Gonzales, Juanita – Oval Box with Mountain and Cloud Designs (1930s)
This is an unusual oval clay box by Juanita Gonzales and Wo-Peen Gonzales. Juanita would make the piece and polish them while Wo-Peen would paint the designs. The box has an oval shape and it is painted with mountain and rain designs. They are boldly painted onto the polished surface. The lid has birdwing patterns. The box was fired a deep black coloration. It is signed on the bottom, “Juanita”. It is in good condition with no chips, cracks, restoration, or repair but some surface water damage and I’ve priced it accordingly.
There has long been a fascination with boxes, that is to say, square or rectangular clay vessels with flat, clay lids. At the Pueblos of New Mexico, there is a historic precedent for these square-shaped pieces that were typically used for holding corn meal for Pueblo dances. These boxes, however, typically did not have lids, and more likely, carved or raised ends.

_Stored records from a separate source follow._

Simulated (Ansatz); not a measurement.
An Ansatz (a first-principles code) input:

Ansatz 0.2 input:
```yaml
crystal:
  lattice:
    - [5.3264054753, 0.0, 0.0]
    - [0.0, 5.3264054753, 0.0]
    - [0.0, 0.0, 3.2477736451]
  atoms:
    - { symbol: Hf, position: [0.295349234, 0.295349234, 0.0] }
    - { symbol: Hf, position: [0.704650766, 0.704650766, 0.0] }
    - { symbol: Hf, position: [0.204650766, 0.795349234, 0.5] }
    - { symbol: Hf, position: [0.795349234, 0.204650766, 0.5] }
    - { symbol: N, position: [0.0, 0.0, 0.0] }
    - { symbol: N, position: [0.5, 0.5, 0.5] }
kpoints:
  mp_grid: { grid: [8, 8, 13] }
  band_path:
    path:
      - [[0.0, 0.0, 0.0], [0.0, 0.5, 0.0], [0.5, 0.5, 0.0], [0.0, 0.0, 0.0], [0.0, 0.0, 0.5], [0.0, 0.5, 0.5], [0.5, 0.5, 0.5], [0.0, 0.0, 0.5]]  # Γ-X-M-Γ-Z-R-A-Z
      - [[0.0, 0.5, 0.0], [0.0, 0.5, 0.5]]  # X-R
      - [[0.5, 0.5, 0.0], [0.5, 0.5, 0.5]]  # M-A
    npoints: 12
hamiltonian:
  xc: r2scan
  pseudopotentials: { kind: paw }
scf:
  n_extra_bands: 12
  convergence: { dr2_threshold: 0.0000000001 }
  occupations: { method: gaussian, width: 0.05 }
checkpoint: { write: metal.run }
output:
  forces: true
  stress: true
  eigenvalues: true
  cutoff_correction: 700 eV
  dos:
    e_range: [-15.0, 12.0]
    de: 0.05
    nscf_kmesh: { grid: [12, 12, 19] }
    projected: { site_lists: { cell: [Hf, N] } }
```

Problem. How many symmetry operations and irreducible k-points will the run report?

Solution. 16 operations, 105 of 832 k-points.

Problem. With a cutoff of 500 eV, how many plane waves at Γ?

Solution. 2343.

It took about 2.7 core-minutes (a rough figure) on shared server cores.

In the 1920s there was a revival of boxes at San Ildefonso at the same time as the “new” black-on-black style of pottery. The boxes had flat sides, but later, some were cylindrical. They were painted on each side and they had a flat lid with a handle. The style of the handle, and its direction, were often indicative of the potter. While some boxes may still have been made for cornmeal, most were made to hold cigarettes, small cigars, or curious, for the newly arriving tourist trade. The potters of San Ildefonso in the 1920s were each adept at making these pieces.
Boxes are difficult to make and crack in drying and firing. The same with the flat lids. Not surprisingly, over the past 100 years, the boxes have not fared well as they are often cracked or chipped. The lids are often missing or damaged. They are not only one of the most difficult and sought-after forms, but also one that is the least resilient to time.